The comedian digs into the making of his famous Season 35 sketch in an exclusive clip from Questlove's new SNL Music documentary
Fred Armisen recalls how Saturday Night Live helped shape his musical taste and led him to create one of his own great sketches — “Band Reunion at the Wedding” — in a new exclusive clip from Questlove’s upcoming documentary, Ladies & Gentlemen… 50 Years of SNL Music.
“SNL was such a huge part of my musical taste,” Armisen says at the top of the clip. “Not just that I liked the bands that were on there, but it influenced the way I wanted to make art. And ‘Band Reunion at the Wedding’ is a very personal sketch or me.”
The original sketch aired back in Feb. 2010, on an episode hosted by Ashton Kutcher and featuring musical guests Them Crooked Vultures. The premise is simple: A proud dad gets his old band back together to play a song at his daughter’s wedding, only for the group to bash out an early Eighties-style hardcore song, replete with diatribes about Ronald Reagan and white picket fences, all while destroying the venue.
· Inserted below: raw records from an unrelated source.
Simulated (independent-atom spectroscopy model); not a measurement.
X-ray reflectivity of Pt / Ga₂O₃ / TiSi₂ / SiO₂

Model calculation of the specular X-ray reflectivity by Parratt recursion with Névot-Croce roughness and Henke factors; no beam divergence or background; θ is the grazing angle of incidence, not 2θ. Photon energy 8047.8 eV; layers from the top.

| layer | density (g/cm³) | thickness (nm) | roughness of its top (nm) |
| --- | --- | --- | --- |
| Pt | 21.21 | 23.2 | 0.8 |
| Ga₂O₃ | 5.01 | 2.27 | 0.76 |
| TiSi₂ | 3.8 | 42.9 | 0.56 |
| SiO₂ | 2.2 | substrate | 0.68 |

“We’re Crisis of Conformity, thank you,” Armisen deadpans after the song, while all of (well, at least some of) the wedding attendees stand up and cheer.
In the new Ladies & Gentleman clip, Armisen remembers how the sketch came together. He enlisted Bill Nader to play bass, Kutcher to play guitar, and luckily, with Dave Grohl already around to play with Them Crooked Vultures, they had the perfect drummer available.
“I didn’t have to explain anything,” Armisen says of Grohl. “He comes from that music.”
Ladies & Gentlemen… 50 Years of SNL Music is set to premiere next Monday, Jan. 27. The massive three-hour feature will dig into SNL‘s most famous music-based sketches and monumental live performances, featuring interviews with past musical guests, cast members, writers, and producers to examine the show’s musical legacy. The film will feature interviews with artists like Dua Lipa, Mick Jagger, Bad Bunny, Billie Eilish, Olivia Rodrigo, Darryl “DMC” McDaniels, and Jack White.